Education is hollow without Art

“Cultivation of the Mind should be the ultimate aim of human existence” – said Dr. B. R. Ambedkar. Well, what could be more stimulating and productive than art? The art of creating something, where the brain intercepts an idea and grows it into a manifold entity. Whether it’s writing an article, a poem, a story or making a painting, a sketch, or anything that is original and has a manifestation of ‘I’ in it; creativity is the highest form of human expression.

As Ernst Fischer writes in ‘The Necessity of Art’, “For make no mistake about it, work of an artist is a highly conscious and rational process at the end of which the work of art emerges as mastered reality – not at all a state of intoxicated inspiration”. So why does art (creativity, broadly) struggle to find its place in formal education?

Speaking of India, our popular education system is leg-shackled to archaic ideas of Brahminical pedagogy tweaked to supplement the ‘Market’. Artistic merit is largely earned through degrees and social position i.e., privilege. These individuals seem to create towering standards, that will fall into place, if this base of ‘privilege’ shifts.

The arrogance of this ‘merit’ forces – replication. Only replicas of these so-called acmes can work perfectly. We’ll use the analogy of a photocopier to understand this; the industry is the photocopier and the workforce is the ink, electricity, service parts etc. used to keep the industry running. They are only supposed to do what they are meant to do. They are nothing but, “cogs of a machine”. Individual creativity has no place here. To effect this, our ancient rote learning system is used.
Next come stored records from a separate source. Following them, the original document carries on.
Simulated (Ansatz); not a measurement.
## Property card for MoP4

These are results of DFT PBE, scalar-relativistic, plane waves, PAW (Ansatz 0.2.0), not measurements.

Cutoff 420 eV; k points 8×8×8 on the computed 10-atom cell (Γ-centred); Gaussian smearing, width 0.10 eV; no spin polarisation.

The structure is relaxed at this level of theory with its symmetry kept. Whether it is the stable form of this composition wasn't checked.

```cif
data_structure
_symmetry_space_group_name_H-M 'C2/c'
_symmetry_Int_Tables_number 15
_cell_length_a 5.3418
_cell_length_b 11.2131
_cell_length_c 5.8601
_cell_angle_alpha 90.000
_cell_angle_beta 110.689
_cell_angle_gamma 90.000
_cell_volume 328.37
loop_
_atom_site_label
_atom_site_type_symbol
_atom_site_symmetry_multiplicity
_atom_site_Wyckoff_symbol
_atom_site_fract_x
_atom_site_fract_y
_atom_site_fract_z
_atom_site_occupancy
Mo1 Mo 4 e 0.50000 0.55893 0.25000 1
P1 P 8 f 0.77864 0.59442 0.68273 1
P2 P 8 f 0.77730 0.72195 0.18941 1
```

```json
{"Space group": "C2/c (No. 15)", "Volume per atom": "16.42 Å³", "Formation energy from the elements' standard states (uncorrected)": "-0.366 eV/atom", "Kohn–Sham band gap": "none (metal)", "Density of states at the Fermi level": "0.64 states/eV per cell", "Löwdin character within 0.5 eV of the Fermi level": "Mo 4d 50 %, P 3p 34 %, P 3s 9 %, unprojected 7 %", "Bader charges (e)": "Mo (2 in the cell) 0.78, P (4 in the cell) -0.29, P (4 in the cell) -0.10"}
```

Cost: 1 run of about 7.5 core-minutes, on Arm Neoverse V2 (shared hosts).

Though indifference towards art is often witnessed in our culturally old-fashioned but neo-liberal Indian society, I recall an incident from my days at college that reconfirmed this. It was a ‘free-period’ and while the whole class was busy talking, playing games or surfing the internet on their mobile phones, I chose to draw. The substitute teacher came to me and asked me what was I doing. I told her that I was drawing and she immediately retorted, “Why did you join an engineering college if you wanted to draw?”. I bet Leonardo Da Vinci would turn in his grave if he heard this.

We should realise that it was creativity that gave rise to education. Someone had an idea and upon successful implementation, she/he started to teach people how to do it.

Again, creativity is becoming rare and we are only “manufacturing” service parts that could perpetuate the existing machinery. More specifically, we are manufacturing lubricants to oil a machine no one wishes to change.

Even the most sophisticated technology is fruition of an idea. That’s where an artist comes in. The artist has the talent to provide you with the first blueprint; while you’ll be pondering upon the practicality of the machine. You are fettered, and the artist is not. Education, as it is now, has confined you with bookish rules.

It surprises me that how much effort is put into education to separate science from art.

“The more bookish you are, the greater the technocrat you’ll become”. I believe we failed as policy makers when we decided to distinguish art from science when great scholars, theorists, architects and inventors like Vinci, Raphael, Maria Merian and even Ambedkar, were passionate artists themselves. They came up with ideas “ahead of their time” as they could think and represent what they visioned on paper quickly giving them a head start.

Poetically, Nature is a dreamer and an artist. The theropods dreamt and became birds, the first microorganisms dreamt and became the theropods. The potential of creativity is greatly undermined. It is time we let humans be humans, naturally.